Releasing Your Body, Revealing Your Story: Or, Faith

**Note! Special offer for writers interested in my Saturday, March 19 workshop Releasing Your Body, Revealing Your Story in Oakland (1:00-3:45 p.m. at Flying Studios at 4308 Telegraph Ave.) Bring a friend, both of you get $10 off the workshop fee. Email me through the contact page on this blog or contact Sandra at sandrakstringer@gmail.com to register.**

I’m really excited about this upcoming workshop I’m teaching with my friend Sandra Stringer on March 19th in Oakland: Releasing Your Body, Revealing Your Story: A Writing and Movement Workshop for Writers.

FlyerFinalREDUXI’m excited because I’ve been ruminating a lot on the nature of fear, and how it prevents us from doing good creative work. Truthfully, I feel like the thing that hinders me is more like procrastination, and grading papers, and parenting, but nonetheless I think it’s all of a piece: I get tense in my body and in my mind because of work, social, and familial obligations, and I worry that I won’t get everything done, so I act frantic, and then I don’t carve out enough space to write, and then I feel bad, and then I can’t work because I feel bad, and then…

Sound familiar? 

Anyway, it goes something like that, and I’m excited to do a workshop where we simply slow down for a couple of hours, let the body do its thing (e.g., release), and see what happens. I realize, in fact, that I’ve been craving this kind of time to just be still for several weeks. This is always a busy time of year; the papers-to-grade seem never-ending, spring break is fast approaching, somehow we’re supposed to plan for summer already (!), and we’ve had family visiting and more family coming. (I love seeing them all, so much, and it also means that I lose some writing time.)

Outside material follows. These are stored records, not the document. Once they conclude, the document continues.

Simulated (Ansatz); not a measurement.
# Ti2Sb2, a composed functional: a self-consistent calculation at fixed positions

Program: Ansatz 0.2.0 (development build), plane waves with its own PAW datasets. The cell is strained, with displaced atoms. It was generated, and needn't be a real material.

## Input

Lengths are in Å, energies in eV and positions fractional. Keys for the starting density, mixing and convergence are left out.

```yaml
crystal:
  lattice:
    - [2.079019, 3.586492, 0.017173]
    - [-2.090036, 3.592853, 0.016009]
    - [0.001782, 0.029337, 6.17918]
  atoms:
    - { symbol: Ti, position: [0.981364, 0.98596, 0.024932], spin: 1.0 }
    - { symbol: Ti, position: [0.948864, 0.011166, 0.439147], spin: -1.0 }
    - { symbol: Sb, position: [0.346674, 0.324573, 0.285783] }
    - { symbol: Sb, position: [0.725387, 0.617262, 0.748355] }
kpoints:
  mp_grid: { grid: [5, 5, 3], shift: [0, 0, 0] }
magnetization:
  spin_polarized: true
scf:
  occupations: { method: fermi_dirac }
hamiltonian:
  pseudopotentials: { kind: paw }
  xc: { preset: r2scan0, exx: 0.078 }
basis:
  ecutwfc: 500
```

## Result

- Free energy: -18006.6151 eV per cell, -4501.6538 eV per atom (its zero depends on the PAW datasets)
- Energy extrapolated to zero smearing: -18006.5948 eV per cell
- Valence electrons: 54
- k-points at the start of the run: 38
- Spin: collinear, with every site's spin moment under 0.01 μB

So it should be a good afternoon.

In preparation for the workshop, I’ve been reading the famous book The Artist’s Way, which I’ve heard of for years but never picked up. The book is full of interesting practical ideas and an overarching theory that some would probably find a little too much: this notion that, to be an artist, writer, or creative person generally you need to put your faith in some kind of higher power. It’s all a bit 12-steppy, and yet, and yet—there is something about it that really resonates with me. Julia Cameron, the author, talks about the divine plan and how creativity works through us, like God working through us, and how, in a sense, you just need to make yourself receptive and then do the work and then, poof, it will all work out: you will become a creative and successful person. If you’re not religious, it might sound crazy (and I am not, so at first it was a little alarming for me), but it echoes notions of creativity that seem to be finding me everywhere these days: in this terrific Radiolab episode featuring Elizabeth Gilbert, and in a TED talk she did a few years back, both of which, when I first listened, absolutely blew my mind.

In a nutshell, Gilbert suggests that creativity is something outside of us, that creativity finds us, like a muse, or a little floating angel, as long as we’re open and receptive to it. There is something very anti-Puritanical about this notion! I, personally, was raised to work hard and not to expect too much. But for Gilbert, and Cameron, there is this belief that if you’re a good and dogged creative person, if you put the words on the page again and again and again, the universe will reward you with little gifts: a first chapter, a beautiful painting, the faith to keep going.

Whether you believe it or not, it’s kind of comforting, wouldn’t you say? It reminds me, actually, of my decision to name my chapbook Faith a few years back. I was obsessed with the word; it cropped up for me in everything I wrote. I think my entire notion of “faith” at that time centered around the belief that the words would keep coming, that things would work out if I kept at it. And in a way, I guess that’s what Julia Cameron and Elizabeth Gilbert are trying to say.

I hope, in my way, to bring some of that wisdom to the workshop the 19th.

Enough philosophizing for today; I need to go get some work done.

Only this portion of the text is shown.